It’s said there are no certainties in life other than death and taxes, but at least when it comes to the latter people have some degree of control. No matter where you live in the U.S., if you own a home you’ll pay property taxes. But a new study illustrates just how much those tax rates can vary by city and state.
A new study from the Lincoln Institute of Land Policy, a Cambridge, Mass.-based think tank, highlights property taxes in the largest cities in each U.S. state and found that homeowners in Bridgeport, Conn. pay the steepest rates to the tax man.
The Lincoln Institute calculated the effective tax rate on primary residences, or the tax bill as a percentage of the property’s market value, and found that Bridgeport residents pay 3.88% on a median-valued home, sharply higher than the 0.30% paid in Honolulu, HI., the cheapest of the 50 states considered.

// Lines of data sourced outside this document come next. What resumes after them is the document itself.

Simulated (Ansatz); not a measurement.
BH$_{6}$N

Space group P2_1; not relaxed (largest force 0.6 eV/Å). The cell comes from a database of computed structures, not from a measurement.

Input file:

Behind Bridgeport, Detroit and Aurora, Ill. came in second and third with 3.81% and 3.72%. On the lower side, Cheyenne and Denver followed Honolulu with 0.65% and 0.66% in effective tax rates.
While property tax rates are an important consideration for homeowners, they may not capture a full view of how these cities treat their taxpayers. In Bridgeport, for instance, the city relies heavily on property taxes for income ($1,891 per person on average), as there is no sales or income tax. In Birmingham, by contrast, residents pay both sales and income tax in addition to property taxes, adding up to $2,429 per resident.
In some cities where property taxes are high, the overall tax bills may not be so lofty due to lower median home prices, the study notes. In Detroit, where median home prices are among the lowest in the study, the effective tax rate is 3.81%, versus 1.13% in New York City, known for its lofty real estate prices.
The average effective tax rate across the 53 cities considered — the largest city in each of the 50 states, Washington D.C plus Chicago and New York City– was 1.5%. Bridgeport, Detroit and Aurora, Ill. were among the cities with above-average rates, while Honolulu, Denver, Boston and Washington D.C. came in below the average.
The average effective property tax rate for the cities considered in the study fell slightly, from 1.511% a year ago, as 31 cities saw rates decrease and 20 seeing increases. Phoenix registered the biggest increase, while Sioux Falls, S.D. saw the biggest decline. ”There is still some lingering effect of housing prices as cities try to make ends meet,” said Adam H. Langley, senior research analyst at Lincoln Institute of Land Policy.
The change in revenue structure, cuts in state aids from high level government, or increase in health care costs, for instance, may have led to the increase or decrease in the property tax rates in the cities, he added.